I've tried to read all of Joe's excellent sticky in this forum several times but (not being that sharpest knife in the draw) I get confused easily.

So I'm trying to tabulate all his excellent research and info into something that my mind can get around, and refer to when needed. At the moment I'm just concentrating on his Stainless Steel section, and would welcome any corrections or criticisms of my interpretation so far.

If anyone would find it easier to correct this draft directly, I've made it available in PDF format (http://www.phile.com.au/SSteel.pdf) and in Excel spreadsheet format (http://www.phile.com.au/SSteel.xls).

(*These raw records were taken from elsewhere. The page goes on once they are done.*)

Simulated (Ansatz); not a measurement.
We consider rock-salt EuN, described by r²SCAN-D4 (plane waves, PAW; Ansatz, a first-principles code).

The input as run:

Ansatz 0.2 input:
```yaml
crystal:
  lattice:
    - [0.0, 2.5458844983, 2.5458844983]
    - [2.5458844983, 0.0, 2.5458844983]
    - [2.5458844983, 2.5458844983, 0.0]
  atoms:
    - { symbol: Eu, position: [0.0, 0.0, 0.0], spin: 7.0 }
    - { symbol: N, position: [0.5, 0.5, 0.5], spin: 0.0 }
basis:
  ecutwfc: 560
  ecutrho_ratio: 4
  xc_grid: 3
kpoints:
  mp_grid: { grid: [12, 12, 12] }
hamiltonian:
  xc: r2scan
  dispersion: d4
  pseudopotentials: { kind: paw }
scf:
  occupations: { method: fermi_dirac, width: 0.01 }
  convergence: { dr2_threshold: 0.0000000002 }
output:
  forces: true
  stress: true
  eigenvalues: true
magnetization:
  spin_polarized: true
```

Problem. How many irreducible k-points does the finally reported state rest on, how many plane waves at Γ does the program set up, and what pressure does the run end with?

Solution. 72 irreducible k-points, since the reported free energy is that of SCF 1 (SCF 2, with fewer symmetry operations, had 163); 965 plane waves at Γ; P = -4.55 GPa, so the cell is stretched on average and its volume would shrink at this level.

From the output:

Once I've incorporated any corrections, and got the OK for the revised draft, I am very happy to make it available to anyone who thinks it might be of some use.

Cheers and thank you
Phil (omni@phile.com.au)

SSteel.jpg
 
Welcome! I think this is a good idea and I'm waiting to see some input from others. A chart like this would have helped me out in the beginning.:thumbup:
 
General comment: As interesting as are these generalizations of production steels are to read, I don't think they are of much use. For the main production pieces, I think steel is one of the last thing you have to worry about after price/grind/handle...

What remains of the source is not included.